Johnson is on firm ground when he asserts that the early editors of Dickinson’s poetry often distorted her intentions. Yet Johnson’s own, more faithful, text is still guilty of its own forms of distortion. To standardize Dickinson’s often indecipherable handwritten punctuation by the use of the dash is to render permanent a casual mode of poetic phrasing that Dickinson surely never expected to see in print. It implies that Dickinson chose the dash as her typical mark of punctuation when, in fact, she apparently never made any definitive choice at all.Main idea: Johnson is right when criticizes early editors. Johnson's own is also bad. The distortion problem issues from Dickinson’s often indecipherable handwritten punctuation.

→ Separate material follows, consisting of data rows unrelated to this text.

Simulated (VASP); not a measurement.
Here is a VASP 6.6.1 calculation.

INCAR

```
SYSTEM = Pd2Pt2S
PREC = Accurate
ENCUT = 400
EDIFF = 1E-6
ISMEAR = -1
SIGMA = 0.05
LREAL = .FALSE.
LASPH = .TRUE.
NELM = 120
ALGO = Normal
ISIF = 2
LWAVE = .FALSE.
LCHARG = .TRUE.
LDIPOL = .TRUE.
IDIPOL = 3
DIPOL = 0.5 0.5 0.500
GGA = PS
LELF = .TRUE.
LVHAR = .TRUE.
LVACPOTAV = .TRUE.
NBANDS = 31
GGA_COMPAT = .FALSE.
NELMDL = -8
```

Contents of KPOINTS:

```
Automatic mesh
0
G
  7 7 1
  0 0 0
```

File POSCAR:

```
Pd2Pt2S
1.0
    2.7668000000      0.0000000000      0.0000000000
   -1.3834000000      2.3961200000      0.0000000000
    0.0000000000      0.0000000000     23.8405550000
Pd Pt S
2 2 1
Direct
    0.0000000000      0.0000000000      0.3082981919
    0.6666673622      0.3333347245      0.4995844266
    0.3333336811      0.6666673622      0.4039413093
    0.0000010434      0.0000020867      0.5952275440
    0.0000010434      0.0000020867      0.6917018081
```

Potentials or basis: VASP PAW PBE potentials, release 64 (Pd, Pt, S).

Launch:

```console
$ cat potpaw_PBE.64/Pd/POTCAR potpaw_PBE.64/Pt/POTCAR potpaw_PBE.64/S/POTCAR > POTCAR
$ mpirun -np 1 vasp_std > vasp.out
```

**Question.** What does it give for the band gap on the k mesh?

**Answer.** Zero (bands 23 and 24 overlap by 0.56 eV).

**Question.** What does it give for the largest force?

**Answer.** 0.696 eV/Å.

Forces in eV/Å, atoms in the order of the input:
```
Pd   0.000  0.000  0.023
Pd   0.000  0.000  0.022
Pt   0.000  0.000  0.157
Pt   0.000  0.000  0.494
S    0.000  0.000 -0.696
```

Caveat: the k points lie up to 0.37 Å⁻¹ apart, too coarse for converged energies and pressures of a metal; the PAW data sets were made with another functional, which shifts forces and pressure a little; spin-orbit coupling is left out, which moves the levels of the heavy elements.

Which of the following best summarizes the author’s main point?
(A) Although Johnson is right in criticizing Dickinson’s early editors for their distortion of her work, his own text is guilty of equally serious distortions. - ok. the best summary.
(B) Johnson’s use of the dash in his text of Dickinson’s poetry misleads readers about the poet’s intentions. - irrelevant. Nothing about other editors
(C) Because Dickinson never expected her poetry to be published, virtually any attempt at editing it must run counter to her intentions. - irrelevant. Nothing about Johnson
(D) Although Johnson’s attempt to produce a more faithful text of Dickinson’s poetry is well-meaning, his study of the material lacks sufficient thoroughness. - irrelevant. Problem is not a lack of sufficient thoroughness.
(E) Dickinson’s editors, including Johnson, have failed to deal adequately with the problem of deciphering Dickinson’s handwritten manuscripts.- irrelevant. Nothing about Johnson' criticism.